Erica Goosen graduated from GVSU in 2009 with a mathematics major, along with minors in both business and engineering science. Since graduating, she has earned an MBA Certificate in Design and Innovation Management from Kendal College of Art and Design and is currently working toward an MBA degree from the University of Alabama-Huntsville.
Erica is employed as a Senior Product Engineer with Steelcase, Inc. In her position, she acts as a technical expert for Steelcase products made at the company’s Athens, Alabama plant and handles all changes and problems related to the design of a product over its life cycle. Reasons for changes can include, among other things, the need to address quality complaints and/or to identify means of reducing manufacturing costs. Erica develops test plans, modifies computer-assisted drawing (CAD) files, revises the product’s bill of materials as needed, and ensures all engineering-related documents are updated appropriately.
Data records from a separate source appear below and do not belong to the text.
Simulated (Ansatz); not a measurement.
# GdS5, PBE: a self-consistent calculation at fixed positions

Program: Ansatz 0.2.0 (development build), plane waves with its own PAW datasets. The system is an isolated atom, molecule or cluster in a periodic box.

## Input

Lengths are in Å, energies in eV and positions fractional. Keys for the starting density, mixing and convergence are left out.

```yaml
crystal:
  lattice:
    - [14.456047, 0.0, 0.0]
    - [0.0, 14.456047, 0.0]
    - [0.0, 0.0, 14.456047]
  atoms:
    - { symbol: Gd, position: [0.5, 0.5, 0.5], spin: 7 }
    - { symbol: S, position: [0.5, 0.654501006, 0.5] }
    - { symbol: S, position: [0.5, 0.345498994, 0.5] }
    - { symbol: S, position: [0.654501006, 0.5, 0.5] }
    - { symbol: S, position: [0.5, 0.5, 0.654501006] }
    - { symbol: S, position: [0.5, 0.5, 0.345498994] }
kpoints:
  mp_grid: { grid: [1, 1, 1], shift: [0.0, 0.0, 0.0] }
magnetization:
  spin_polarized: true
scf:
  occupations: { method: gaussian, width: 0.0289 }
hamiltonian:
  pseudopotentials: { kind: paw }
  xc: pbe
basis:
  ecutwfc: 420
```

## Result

In her work, Erica must manage several projects at once. Skills she developed as a math major, which help her in this regard, include the ability to observe multiple complex processes at once, to notice patterns and discrepancies, to tackle multiple problems systematically, and to be very detail-oriented. Specific GVSU courses she cites as being invaluable in her position are Linear Algebra (MTH 227), statistics classes (particularly STA 312 and STA 314), and Programming Language for Parametric Designs (EGR 261).
Erica encourages students interested in majoring math to do so, especially if they are unsure of what career paths they wish to follow. She states, “If you are like I was in college - haven’t narrowed down what you want to do after graduation but recognize you enjoy math - I would recommend a major in mathematics.
Mathematics is a functional, multi-faceted degree. Other majors can pigeonhole you into one field, whereas a mathematics degree can be applied across various fields and careers. A mathematics degree will teach you skills that are valuable and desired by many employers.
Also, don’t feel you need one specific degree for a career. Get a degree in something you are passionate about and enjoy doing. Your skills and experience matter more in the working world than the heading on your degree.”
Erica also advises students to take advantage of internships as a means of gaining professional experience outside the classroom. “Skills and experience are the biggest deciding factors in hiring -- you will have the skill set from your mathematics degree but will need experience. Internships help get your face out to future employers and help you narrow down what you enjoy doing (especially helpful if you are indecisive like me).